Monday, April 28, 2008

Whats Next

I've been trying to figure out what I'm supposed to be doing with my life. The beginning of this school year had good hopes for me, but not being in school has proven to be harder than being there ever was. I'm afraid of getting older, Really I have everything I ever wanted right now, except time. I just want to stop here and enjoy everything and everyone that God has put in my life. I love my friends and being able to hang out with them, but if God points my life in a different direction will I still be able to hold on to those friendships? When I eventually move away I know I'll make new friends and have relationships that I cant compare to anything else, but I'm happy with the friends that I have. I'm scared of leaving them and/or not being able to hang out with them.
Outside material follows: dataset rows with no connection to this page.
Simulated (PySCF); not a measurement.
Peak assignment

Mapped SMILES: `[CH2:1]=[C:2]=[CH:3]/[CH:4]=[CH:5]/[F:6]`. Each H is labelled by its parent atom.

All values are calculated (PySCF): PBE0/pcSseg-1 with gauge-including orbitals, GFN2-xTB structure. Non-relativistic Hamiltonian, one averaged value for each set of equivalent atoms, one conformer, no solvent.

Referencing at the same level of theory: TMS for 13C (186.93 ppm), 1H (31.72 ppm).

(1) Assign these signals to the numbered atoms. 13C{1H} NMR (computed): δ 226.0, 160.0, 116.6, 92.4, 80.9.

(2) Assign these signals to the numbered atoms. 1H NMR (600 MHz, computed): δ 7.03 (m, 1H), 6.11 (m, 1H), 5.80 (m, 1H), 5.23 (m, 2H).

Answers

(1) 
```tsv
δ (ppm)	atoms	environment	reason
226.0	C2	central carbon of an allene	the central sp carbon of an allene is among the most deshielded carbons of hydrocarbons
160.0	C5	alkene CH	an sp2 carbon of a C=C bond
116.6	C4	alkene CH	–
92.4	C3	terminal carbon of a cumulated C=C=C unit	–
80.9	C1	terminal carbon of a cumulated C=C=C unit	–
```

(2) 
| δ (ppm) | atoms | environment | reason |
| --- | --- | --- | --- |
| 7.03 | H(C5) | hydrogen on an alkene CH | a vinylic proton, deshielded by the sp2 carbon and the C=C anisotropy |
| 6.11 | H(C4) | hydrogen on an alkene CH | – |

Another big issue that I've been struggling with is that I want to make a difference in the lives of people who don't have the freedoms and privileges I enjoy, and I know God has put that desire in me for a reason, and I try to be like him and treat everyone like he would want me too, but I want to make more of a difference than being a "good friend". Sometimes I feel like I should be doing something about RIGHT NOW but with so much else going on in life there's no way I could go off to another country to do something about it. God has also given me a passion for music, and I would rather sit and listen to music all day than do anything else. What I struggle with is how I can use my passion for music with my desire to help the needy, and on top of that moving away from my friendships to do it.